NJ State Troopers Upset They Have to Pay Their Own Tolls
TRENTON — State Troopers driving between home and work have to pay their own tolls just like other Garden State commuters, judges said Thursday.
A State Police union has been fighting since 2010 to have the state reimburse troopers who travel the toll roads when they’re off duty.
It was a perk that they had long enjoyed thanks to the New Jersey Turnpike Authority, which also runs the Garden State Parkway, and the South Jersey Transportation Authority.
The authorities ended the practice in November 2010, about the time that Gov. Chris Christie asked all transportation agencies to stop giving out free rides to non-police and non-emergency vehicles.

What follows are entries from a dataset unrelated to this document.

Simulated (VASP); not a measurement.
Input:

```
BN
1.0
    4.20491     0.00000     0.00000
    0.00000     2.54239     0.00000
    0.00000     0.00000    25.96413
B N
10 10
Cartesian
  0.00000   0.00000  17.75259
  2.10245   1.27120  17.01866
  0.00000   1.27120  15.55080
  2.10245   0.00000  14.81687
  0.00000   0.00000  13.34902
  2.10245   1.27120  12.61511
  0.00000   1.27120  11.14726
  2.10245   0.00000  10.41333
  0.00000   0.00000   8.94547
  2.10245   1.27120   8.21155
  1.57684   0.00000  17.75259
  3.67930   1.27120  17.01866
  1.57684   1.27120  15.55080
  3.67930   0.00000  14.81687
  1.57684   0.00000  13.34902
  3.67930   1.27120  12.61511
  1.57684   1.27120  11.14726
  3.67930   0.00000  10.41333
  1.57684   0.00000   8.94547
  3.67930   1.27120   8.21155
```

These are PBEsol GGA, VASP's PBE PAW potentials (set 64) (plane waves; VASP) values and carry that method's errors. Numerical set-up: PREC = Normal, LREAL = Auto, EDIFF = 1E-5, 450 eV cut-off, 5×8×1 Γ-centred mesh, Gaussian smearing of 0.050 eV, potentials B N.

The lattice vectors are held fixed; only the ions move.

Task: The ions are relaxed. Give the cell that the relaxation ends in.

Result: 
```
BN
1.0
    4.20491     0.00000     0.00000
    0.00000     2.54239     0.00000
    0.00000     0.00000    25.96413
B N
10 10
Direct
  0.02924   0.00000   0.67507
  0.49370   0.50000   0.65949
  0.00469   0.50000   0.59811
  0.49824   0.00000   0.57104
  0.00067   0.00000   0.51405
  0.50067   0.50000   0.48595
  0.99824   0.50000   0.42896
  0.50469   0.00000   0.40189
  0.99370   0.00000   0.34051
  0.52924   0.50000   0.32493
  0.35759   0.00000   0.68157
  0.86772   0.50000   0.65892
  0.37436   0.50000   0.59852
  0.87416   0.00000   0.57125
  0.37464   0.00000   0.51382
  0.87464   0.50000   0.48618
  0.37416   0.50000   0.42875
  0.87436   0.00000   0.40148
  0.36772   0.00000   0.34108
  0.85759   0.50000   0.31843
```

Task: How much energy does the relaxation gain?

The State Comptroller that year also faulted the Turnpike Authority for wasting $430,000 a year on their own employees, who were allowed to ride toll-free in their personal vehicles.
The Thursday decision by a two-judge appellate panel overturns an arbitrator who had sided with the State Troopers Fraternal Association, even though the issue of tolls was not part of the troopers' collective bargaining agreement.
The arbitrator had held that the toll-free passage was an established "past practice."
The judges, however, called the arbitrator’s decision “illogical.”
“The toll-free arrangement was a ‘past practice’ between the Authorities and the troopers, not between the troopers and the Division (of State Police),” they said, pointing out that “the privilege of toll-free passage did not relate to any agreed-on benefit in the contract.”
The median salary of the State Police force is $84,400.
The union’s attorney, Michael A. Bukosky, of the firm Loccke, Correia & Bukosky, did not immediately return a request for comment Thursday.